One of the main marketing strategies that can help online retailers build a successful Internet business is search engine optimization (SEO), the process of tailoring your website to the algorithms that search engines use to rank websites based on “signals” that the site emits.
However, search engine algorithms continue to change with time as the Web evolves, so online retailers need to evolve with the engines. We must make sure we keep up-to-date with best practices to claim the best possible rankings for relevant keywords.
If you want your website to rank well in 2012, here are 6 components of SEO that online retailers should know about when optimizing their e-commerce website to rank well in top search engines:
- Keywords. Keyword research is the first step to a successful SEO strategy. Those successful with SEO understand what people are searching for when discovering their business in a search engine. These are the keywords they use to drive targeted traffic to their products. Start brainstorming potential keywords, and see how the competition looks by using Google AdWords Keyword Tool. If you notice that some keywords are too competitive in your niche, go with long-tail keywords (between two and five words) which will be easier for you to rank. The longer the keyword, the less competition you will have for that phrase in the engines.
- Meta tags. Meta tags still play a vital role in SEO. If you type any keyword into a search engine, you’ll see how that keyword is reflected in the title for that page. Google looks at your page title as a signal of relevance for that keyword. The same holds true for the description of that page. (Don’t worry about the keyword title tag — Google has publicly said that it doesn’t pay attention to that tag, since it has been abused by webmasters and all those trying to rank for certain keywords.)

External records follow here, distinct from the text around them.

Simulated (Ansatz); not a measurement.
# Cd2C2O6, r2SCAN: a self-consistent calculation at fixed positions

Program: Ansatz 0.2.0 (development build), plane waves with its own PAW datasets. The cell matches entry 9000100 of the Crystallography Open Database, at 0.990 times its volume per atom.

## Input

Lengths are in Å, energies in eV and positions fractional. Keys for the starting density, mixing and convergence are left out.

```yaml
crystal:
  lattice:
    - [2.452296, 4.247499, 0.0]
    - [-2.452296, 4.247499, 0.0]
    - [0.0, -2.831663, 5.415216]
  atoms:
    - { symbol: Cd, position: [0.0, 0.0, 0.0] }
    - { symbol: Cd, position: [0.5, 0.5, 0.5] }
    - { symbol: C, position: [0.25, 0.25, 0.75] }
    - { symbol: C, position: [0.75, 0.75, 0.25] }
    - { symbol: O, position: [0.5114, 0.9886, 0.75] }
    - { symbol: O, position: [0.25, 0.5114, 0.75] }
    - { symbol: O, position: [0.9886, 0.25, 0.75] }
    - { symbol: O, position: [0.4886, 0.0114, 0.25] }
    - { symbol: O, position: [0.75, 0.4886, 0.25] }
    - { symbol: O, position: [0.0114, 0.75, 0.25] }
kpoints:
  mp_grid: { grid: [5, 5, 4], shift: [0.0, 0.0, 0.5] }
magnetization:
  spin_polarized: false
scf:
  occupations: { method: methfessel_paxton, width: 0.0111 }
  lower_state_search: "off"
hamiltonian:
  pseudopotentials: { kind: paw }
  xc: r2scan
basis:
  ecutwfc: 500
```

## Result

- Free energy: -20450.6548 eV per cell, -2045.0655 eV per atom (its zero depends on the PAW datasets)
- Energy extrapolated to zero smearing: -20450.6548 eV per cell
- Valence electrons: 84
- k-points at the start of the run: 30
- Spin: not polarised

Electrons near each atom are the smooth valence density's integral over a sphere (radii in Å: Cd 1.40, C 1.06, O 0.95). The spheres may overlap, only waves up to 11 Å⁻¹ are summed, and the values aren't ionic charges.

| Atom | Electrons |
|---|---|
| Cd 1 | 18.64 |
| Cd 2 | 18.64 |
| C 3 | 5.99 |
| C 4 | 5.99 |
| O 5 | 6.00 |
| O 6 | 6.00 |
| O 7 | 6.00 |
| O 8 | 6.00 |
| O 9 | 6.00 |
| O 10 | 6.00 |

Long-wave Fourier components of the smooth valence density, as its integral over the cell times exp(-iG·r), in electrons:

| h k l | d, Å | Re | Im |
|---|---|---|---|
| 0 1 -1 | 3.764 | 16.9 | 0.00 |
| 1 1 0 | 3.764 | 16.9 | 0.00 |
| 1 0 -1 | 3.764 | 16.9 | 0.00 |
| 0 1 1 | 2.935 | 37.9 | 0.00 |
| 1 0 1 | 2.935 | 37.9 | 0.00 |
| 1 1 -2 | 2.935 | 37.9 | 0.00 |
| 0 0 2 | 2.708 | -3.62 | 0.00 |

- Content. It’s true, content is king. Search engines have stated that creating quality content is the best way to not only rank for keywords, but also create positive user experiences. It will also go a long way with making sure you’re educating your consumer, and being an authority in your niche will leads to boosts in sales.
- Backlinks. If content is king, then backlinks are queen. Remember, it’s not about which site has the most links, but who has the most quality links pointing back to their website. Build backlinks by submitting monthly or bi-monthly press releases on any exciting company, and contacting popular blogs in your niche to see how you can work together to get a backlink from their website. Create the best possible product site you can, so people talking about the products you sell will link back. Try creating graphics or newsworthy content that will influence bloggers and news websites to link that content.
- Social media. The algorithms have truly changed since social media first emerged. Many content websites are community-oriented — Digg began allowing users to vote which stories make the front page, and YouTube factors views and user ratings into their front page rankings. Therefore, e-commerce stores must establish a strong social media presence on sites like Facebook, Pinterest, Twitter, etc. These social media sites send search engines signals of influence and authority.
- Product images. If you think images don’t play a role, think again. When many consumers search for products in the search engines, not only are they looking at the “Web” results, but they’re also looking at the “images” results. If you have quality images of that product on your site — and the files’ names contain relevant keywords — these images will rank well in search engines. This avenue will drive a lot of traffic to your site, as potential customers will click on that image to find your store.
In addition to optimizing these six areas of your site, analyze your competitors and see what they are doing in terms of on-page optimization, off-page optimization (competitive link analysis) and social media. While you may be doing a lot of the same things they are, it’s incredibly important to think outside the box to get a leg up over the competition.